Furthermore, what can be done about it?
"This is about doing the right thing for our kids," Pettigrew said at the time. "Far too many children out there get put into the foster care system. We need to find out why."
"Even among more affluent families, African American and Native American children enter the system in greater numbers and stay longer," says Germaine Covington of The Black Child Development Institute. "It's a national issue."
Tonight, experts come together to scrutinize the problems and brainstorm possible solutions.
The Child Welfare Community Forum Addressing Racial Disproportionality for African American and Native American Children runs from 6 to 8 p.m. at the First AME Church, 1522 14th Ave.
"We've long been interested in the disproportionality affecting the African American youth entering the foster care system," Covington says. "At every point in the system there is disproportionality."
The most recent research in King County, conducted in 2004 by Wanda Hackett Enterprises of the University of Washington Northwest Institute for Children and Families, showed that while children of color comprise one third of all children in the county, they make up more than half of all children currently in foster care.

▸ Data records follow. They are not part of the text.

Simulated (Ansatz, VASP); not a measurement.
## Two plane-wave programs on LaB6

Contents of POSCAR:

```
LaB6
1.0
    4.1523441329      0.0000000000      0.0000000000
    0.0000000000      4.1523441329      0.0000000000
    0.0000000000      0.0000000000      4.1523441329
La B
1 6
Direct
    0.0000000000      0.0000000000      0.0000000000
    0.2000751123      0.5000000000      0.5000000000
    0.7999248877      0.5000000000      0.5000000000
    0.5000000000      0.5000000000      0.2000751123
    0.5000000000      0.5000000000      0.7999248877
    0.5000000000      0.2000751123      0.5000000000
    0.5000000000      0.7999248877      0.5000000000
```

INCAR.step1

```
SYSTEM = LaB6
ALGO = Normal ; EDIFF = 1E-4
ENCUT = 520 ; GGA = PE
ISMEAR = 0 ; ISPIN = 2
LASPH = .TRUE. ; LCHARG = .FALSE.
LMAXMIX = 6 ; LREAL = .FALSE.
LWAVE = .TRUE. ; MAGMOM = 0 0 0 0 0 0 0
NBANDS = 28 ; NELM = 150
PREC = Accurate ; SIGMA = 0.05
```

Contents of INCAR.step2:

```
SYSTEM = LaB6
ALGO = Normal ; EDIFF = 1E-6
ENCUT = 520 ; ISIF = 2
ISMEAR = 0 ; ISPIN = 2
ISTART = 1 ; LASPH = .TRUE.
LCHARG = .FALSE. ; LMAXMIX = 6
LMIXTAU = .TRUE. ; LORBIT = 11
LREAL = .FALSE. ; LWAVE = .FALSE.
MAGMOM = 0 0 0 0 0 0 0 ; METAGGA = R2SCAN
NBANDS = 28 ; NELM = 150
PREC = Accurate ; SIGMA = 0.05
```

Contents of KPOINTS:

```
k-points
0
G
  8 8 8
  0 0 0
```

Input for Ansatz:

African American and Native American children make up eight percent of the total population, yet these two groups alone comprise 25 percent of child welfare referrals investigated by officials; 33 percent of children removed from their homes and put into foster care; and 50 percent of children who remain in foster care four years after removal from their families.
One area of the research looked into the factors contributing to the overrepresentation of Black and Native American kids in the system.
A focus group of youths who had lived in foster homes, caseworkers, families, foster parents and others, contributed dozens of observations on the issue.
The research found that, the longer children stay in the child welfare system, the greater the racial disparity grows.
Panel leaders at tonight's child welfare forum include Carol Spigner, professor at the University of Pennsylvania School of Social Work and a member of the Pew Commission on Children in Foster Care, which has released recommendations to overhaul America's child welfare system.  
Also speaking will be Terry Cross, founder and executive director of the National Indian Center, author of "Positive Indian Parenting Curricula and Cross-Cultural Skills in Indian Child Welfare."  
Covington said the event's organizers are bringing experts from around the country because King County has emerged as a leader nationally in searching for a solution to the chronic racism in foster care.
But it hasn't been easy. E  arlier this year the first-of-its-kind Office of African American Children's Services was dismantled after federal investigators ruled that children could not be assigned to it on the basis of their race.
Now, Covington says, officials have set up a county office designed to work with families and children based on their zip code, with beefed up cultural competency guidelines and, hopefully she said, a greater emphasis on either reunification of families to placing of children with relatives.
But the issue keeps coming back to one thing, she says: the fact that race matters more than economics for families and kids caught in the system.